I'm not party to the detail (so none of this is confirmed) - but broadly the policy in London has already moved towards safe, segregated cycle lanes.
So, expect to see many more, probably including some longer eye-catching ones.
There will also be more focus and money spent on junctions.
The buzzword will be "step-change".
Aside from the infrastructure - which cyclists will no doubt judge when it is delivered - this is also a big day and a victory for London's cycling bloggers.
These sites - among others - started campaigning for improvements to cycling safety in the years before the last Mayoral election. They were a thorn in the side of the Boris Johnson administration:
Their voices - and the message - got louder after a number of deaths, particularly around Bow roundabout.
They also began to shift the policy of more traditional organisations like the London Cycling Campaign, which in turn became more aggressive in its demands.
They were also helped by the campaign at The Times just prior to the last Mayoral Election.
Then the cycling lobby - usually a split and disconnected group - managed to get all the candidates to commit to improvements to cycling safety.
To give the Johnson administration credit, they have since engaged with the lobby, including some of the bloggers.
And now some of these internet campaigners have become involved and had direct input into an announcement set to be made tomorrow.

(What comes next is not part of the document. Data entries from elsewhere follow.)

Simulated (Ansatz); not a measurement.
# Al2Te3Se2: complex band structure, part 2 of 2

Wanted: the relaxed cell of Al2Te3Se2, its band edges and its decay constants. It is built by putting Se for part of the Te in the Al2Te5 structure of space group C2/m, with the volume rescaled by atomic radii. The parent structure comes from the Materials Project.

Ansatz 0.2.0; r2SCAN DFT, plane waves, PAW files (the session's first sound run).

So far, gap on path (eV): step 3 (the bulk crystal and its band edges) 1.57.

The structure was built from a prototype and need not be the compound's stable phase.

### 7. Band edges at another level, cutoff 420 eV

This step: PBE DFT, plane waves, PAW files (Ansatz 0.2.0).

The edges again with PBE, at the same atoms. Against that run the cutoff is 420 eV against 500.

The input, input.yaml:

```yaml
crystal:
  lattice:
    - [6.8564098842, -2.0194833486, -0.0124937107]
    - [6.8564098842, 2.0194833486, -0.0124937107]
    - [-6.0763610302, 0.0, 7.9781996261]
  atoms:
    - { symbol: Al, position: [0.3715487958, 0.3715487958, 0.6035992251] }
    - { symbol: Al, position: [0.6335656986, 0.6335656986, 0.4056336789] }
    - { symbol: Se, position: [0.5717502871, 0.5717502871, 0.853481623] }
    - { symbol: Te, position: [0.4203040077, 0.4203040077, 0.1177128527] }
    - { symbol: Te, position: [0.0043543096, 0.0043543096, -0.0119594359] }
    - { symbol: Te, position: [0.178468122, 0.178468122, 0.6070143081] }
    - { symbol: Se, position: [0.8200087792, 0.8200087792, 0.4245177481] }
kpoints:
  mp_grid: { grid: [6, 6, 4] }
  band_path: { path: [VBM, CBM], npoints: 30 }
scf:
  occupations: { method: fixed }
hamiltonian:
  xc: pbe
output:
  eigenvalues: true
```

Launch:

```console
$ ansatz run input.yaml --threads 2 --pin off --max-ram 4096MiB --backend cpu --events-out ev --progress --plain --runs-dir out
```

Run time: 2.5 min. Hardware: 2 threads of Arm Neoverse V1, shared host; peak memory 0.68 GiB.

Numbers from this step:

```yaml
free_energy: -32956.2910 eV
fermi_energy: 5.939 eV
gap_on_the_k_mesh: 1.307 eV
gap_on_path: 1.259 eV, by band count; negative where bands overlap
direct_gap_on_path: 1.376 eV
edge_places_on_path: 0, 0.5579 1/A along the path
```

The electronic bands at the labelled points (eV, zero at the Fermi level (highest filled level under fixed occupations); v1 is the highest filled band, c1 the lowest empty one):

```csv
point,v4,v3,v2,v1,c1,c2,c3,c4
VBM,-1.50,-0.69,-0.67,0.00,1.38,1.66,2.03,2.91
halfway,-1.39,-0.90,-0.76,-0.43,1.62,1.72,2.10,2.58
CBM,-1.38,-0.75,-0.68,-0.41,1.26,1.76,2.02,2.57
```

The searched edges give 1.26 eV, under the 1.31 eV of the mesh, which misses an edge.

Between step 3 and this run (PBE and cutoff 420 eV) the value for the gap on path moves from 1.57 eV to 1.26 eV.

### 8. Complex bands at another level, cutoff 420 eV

The cycling commissioner himself, Andrew Gilligan, has written and blogged about cycling for some time.
He has been critical of Transport for London and Cycling Superhighways on a few occasions.
The headlines tomorrow will probably be about the practicalities of the new infrastructure.
But what it will also show is the power of bloggers in mobilising opinion and changing the political landscape.
Tomorrow we will see the mayor outline his vision for cycling over the next 10 years.
Is this the first transport policy moulded by bloggers?